Friday, September 29, 2006

Infrequent blog posting

Seems a while since I have posted here and recently I haven't posted anything here about databases. But I continue to write and post blog articles. I have been writing some articles for my new employer over at Pythian

I went through a period where I haven't had a lot of time to keep up-to-date with what has been going on and some of the sources which I had been using as a quick summary have descended badly, ahh you get what people vote for.

Prepare for a brain dump...

It is interesting to see the change in content, and also what it takes to get an article promoted to the first couple of pages, very interesting how quickly people form blocs or cliques which provide almost guaranteed high rank.

In a way purchase decisions are like voting, however unlike a slight peer pressure (hard to define is it being cool, being a "friend") your personal money is on the line. There has been plenty of work done on purchasing decisions and money management where your money is on the line as opposed to other people's money.

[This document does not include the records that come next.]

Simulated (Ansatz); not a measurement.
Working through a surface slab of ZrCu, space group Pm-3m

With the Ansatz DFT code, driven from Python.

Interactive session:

A long line of economists from Adam Smith to Hayek use of the idea that it is impossible to determine how people act or what priorities or self-interest plays in buying and selling, hence the impossibility of trying to set a price, I agree even agent based modeling whilst better does not capture the essence of each purchase or sale decision. Stop however before we proceed to take that idea use the relativist idea that everything is subjective. What they were saying is that the price contains many many decisions reflecting the opinions of many people.
If at a point in time you can start to model and predict purchases decisions of a majority of people, or sufficient number for a profitable outcome you have gained an edge.

I wonder if this is still true where the decision has no effect on the hip-pocket (free voting) or hidden, for example taxpayer subsidies or taxpayer funded services. There is plenty of real evidence that you get the lowest common denominator or excessive freeriders (tragedy of the commons).

Would a subscription model enable news aggregator websites a cleaner picture, would the voting be just limited to the subscribers (who are paying) and therefore fit a certain demography model? What about the places like Yahoo who use the concept of futures or shares for different areas to get a feel for the buzz.

Can we use data from purchasing decisions ala Amazon to track what is hot, most books whilst not too expensive provide at least one insight what is happening. I am not sure about you but Amazon is still a personal thing. So most of my purchases from Amazon are my purchases not a family or friend.

What other sources exist?
do new academic papers provide a clue to what could be hot or what has been hot? The purchase decision isn't so much monetary, more fundamental, normally a large investment in time by the writer(s) and also the reviewers.
Unfortunately those decisions are guided like any media by editors.

So what other sources exist?

Have Fun

Saturday, September 02, 2006

Little gem found whilst websurfing

Do you still websurf?

Or is it all google and RSS and aggregators?

Is what you read presented to you as the result of a popularity contest at digg, reddit, or even google (page rank is a popularity contest)?
I am beginning to understand, partially as some of those sources signal to noise ratio decreases and partially from watching how articles become popular and how there is a huge demand for Search Engine Optimization (SEO).

I was bouncing from one article to another, seeing something interesting and opening a firefox tab to read or bookmark for later digestion and came across an interesting article or transcript of Bruce Sterling about pervasive computing. A gem!

I have listened to a couple of Bruce Sterling's presentations via podcasts from ITconversations
and old Bruce has a way with words. I rate his presentations highly and feel they are actually just as effective, just hearing the voice as I guess seeing the presentation.

I am in mind expansion mode at the moment, and it is time to learn more again.

Ever see people use the word "Grok" before? If you don't the background to the word check out Robert Heinlein "Stranger in a strange land". I am not Grok-ing stuff at the moment, I am purely sucking in new concepts before I can begin to understand.